I just received the 2016 catalog of workshops from the Haystack Mountain School of Crafts. Detailed workshop information won’t be posted online until January 1st, so you’re getting an early sneak peek!
There are a couple workshops of note that are bookish:
During session two (June 26 – July 8), Rebecca Goodale is teaching Artist’s Books: The Balancing Act of Concept and Form. Here’s the description:
At every turn you will discover a myriad of choices all leading the way to success. The rich complexity of the artist’s book involves rhythm, pace, and form and is driven by a desire to express an idea and/or narrative over and across the pages. In this workshop participants will develop a vocabulary of book structures and then consider appropriate concepts to use with those forms. Demonstrations, design exercises, and various book arts techniques (including binding) will engage participants at all levels.
Rebecca’s workshop is sure to be wonderful – she’s got skills. She works as the coordinator for the Kate Cheney Chappell ’83 Center for Book Arts at the University of Southern Maine (their programming is fantastic). Her creative work focuses on Maine’s endangered/threatened flora and fauna – check out her collaborative project inspired by leafcutter ants.
Although it’s categorized as a Graphics workshop, there’s another book arts-y offering during session four (July 31 – August 12) – A Letterpress, an Artist’ Book, and some text walk into a bar… (hello, best title ever) with Erin Sweeney.
Here are the details on her workshop:
This intensive workshop will focus on the depth and breadth of the artists’ book. Participants will learn a variety of printmaking techniques using a Kelsey platen press and a Showcard proof press, experimenting with alternative materials, as well as type, to create imagery. Using materials we have created, we will construct several artists’ books – these structures will combine traditional techniques (folding, binding) and materials with innovative structures. We will also work with text – generated through several simple prompts – and look to house image, text, and objects in new and surprising ways. Students will also have the opportunity to collaborate, and the emphasis will be on fun and experimentation.

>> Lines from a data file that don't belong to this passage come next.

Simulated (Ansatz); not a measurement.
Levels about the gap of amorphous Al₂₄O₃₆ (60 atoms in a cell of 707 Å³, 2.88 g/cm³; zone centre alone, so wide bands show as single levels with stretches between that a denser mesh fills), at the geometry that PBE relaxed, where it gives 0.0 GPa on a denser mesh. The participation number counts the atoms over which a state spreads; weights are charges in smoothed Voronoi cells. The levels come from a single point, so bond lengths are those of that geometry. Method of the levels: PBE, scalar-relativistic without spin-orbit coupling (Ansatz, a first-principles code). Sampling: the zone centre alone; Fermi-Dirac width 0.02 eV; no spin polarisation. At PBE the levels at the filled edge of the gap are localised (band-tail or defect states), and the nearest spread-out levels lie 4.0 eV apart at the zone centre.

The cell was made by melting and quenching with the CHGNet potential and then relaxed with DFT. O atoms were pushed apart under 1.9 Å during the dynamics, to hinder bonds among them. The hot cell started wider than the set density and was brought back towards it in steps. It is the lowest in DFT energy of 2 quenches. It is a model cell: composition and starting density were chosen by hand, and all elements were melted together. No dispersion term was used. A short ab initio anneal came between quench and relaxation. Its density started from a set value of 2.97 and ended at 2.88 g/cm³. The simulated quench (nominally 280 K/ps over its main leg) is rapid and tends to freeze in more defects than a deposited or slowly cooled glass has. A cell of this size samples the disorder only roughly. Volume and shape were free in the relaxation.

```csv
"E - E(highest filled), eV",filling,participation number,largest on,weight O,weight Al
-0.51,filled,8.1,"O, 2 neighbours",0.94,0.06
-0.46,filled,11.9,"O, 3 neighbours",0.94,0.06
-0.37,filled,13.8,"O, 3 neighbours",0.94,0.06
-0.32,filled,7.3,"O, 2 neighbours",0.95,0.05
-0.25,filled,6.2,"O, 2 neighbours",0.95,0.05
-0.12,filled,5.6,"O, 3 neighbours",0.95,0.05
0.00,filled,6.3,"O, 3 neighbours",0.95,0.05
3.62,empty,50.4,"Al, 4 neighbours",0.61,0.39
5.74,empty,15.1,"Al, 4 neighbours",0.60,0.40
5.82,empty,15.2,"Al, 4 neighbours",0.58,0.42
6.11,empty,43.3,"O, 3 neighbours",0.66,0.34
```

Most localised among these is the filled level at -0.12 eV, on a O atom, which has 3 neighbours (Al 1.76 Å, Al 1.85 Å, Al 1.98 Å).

Erin received her MFA in Book Arts and Printmaking from the University of the Arts in Philadelphia (hello, jealous). I met Erin at the Paper and Book Intensive a few years ago. Not only is she an amazing artist, but she’s totally adorable (translate: she must be a fun teacher).
Haystack is accepting applications now through April 1st.
FYI: Workshops aren’t first come, first served – they hold all applications until the deadline, after which they review them and assign students. Be sure to put some serious thought into your application!